Question

The following ethers can, in principle, be synthesized by two different combinations of haloalkane or halocycloalkane and metal alkoxide. Show one combination that forms ether bond (1) and another that forms ether bond (2). Which combination gives the higher yield of ether?

Short answer

Answer: The combination of a primary haloalkane or halocycloalkane (R1-X) and metal alkoxide (R2'-O-M) forming ether bond (1) (-R1-O-R2'-) tends to give a higher yield. However, actual yields may vary due to practical factors and competing reactions.

Step-by-step solution

Identifying the ether structure and bond (1) and bond (2)

Looking carefully at the given ethers, we can identify the ether bond (1) (-R1-O-R2-) and ether bond (2) (-R2'-O-R1'-).

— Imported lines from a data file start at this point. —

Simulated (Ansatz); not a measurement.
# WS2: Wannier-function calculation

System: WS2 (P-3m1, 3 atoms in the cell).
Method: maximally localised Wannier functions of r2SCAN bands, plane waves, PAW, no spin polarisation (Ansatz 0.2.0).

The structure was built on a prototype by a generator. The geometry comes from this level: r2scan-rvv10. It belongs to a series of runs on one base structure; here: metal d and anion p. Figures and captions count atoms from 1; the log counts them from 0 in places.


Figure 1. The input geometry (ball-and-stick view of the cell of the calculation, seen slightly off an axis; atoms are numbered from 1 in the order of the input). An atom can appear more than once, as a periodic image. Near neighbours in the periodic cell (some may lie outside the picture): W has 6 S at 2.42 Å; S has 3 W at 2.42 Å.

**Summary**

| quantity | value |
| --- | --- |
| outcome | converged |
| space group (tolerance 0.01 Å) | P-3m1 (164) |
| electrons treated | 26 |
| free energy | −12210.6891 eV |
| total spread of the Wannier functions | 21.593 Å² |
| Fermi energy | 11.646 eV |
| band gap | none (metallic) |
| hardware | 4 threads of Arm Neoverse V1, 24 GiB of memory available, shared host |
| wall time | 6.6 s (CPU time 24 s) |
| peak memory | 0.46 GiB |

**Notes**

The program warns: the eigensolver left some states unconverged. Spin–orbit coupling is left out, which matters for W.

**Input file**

Determining possible combinations of haloalkane or halocycloalkane and metal alkoxide

In the Williamsons Ether Synthesis, the general reaction can be represented as follows: Primary Haloalkane or Halocycloalkane (R1-X) + Metal Alkoxide (R2'-O-M) -> Ether (R1-O-R2'-) Primary Haloalkane or Halocycloalkane (R2-X') + Metal Alkoxide (R1'-O-M') -> Ether (R2'-O-R1'-) Where X and X' are halogens, and M and M' are metal ions. Note that for higher yield, we want to choose primary haloalkanes because secondary and tertiary ones have higher tendencies for an elimination reaction.

Combination for Ether Bond (1)

Let R1 be a primary alkyl halide and M be a metal ion. Combining R1-X with R2'-O-M will give us the ether having bond (1): R1-X + R2'-O-M -> R1-O-R2'- For example, let R1-X be ethyl bromide (CH3CH2-Br) and R2'-O-M be potassium methoxide (CH3-O-K), the ether formed with bond (1) will be ethyl methyl ether (CH3CH2-O-CH3).

Combination for Ether Bond (2)

Similarly, let R2' be a primary alkyl halide and M' be a metal ion. Combining R2-X' with R1'-O-M' will give us the ether having bond (2): R2-X' + R1'-O-M' -> R2'-O-R1'- For example, let R2-X' be methyl bromide (CH3-Br) and R1'-O-M' be potassium ethoxide (CH3CH2-O-K), the ether formed with bond (2) will be ethyl methyl ether (CH3CH2-O-CH3).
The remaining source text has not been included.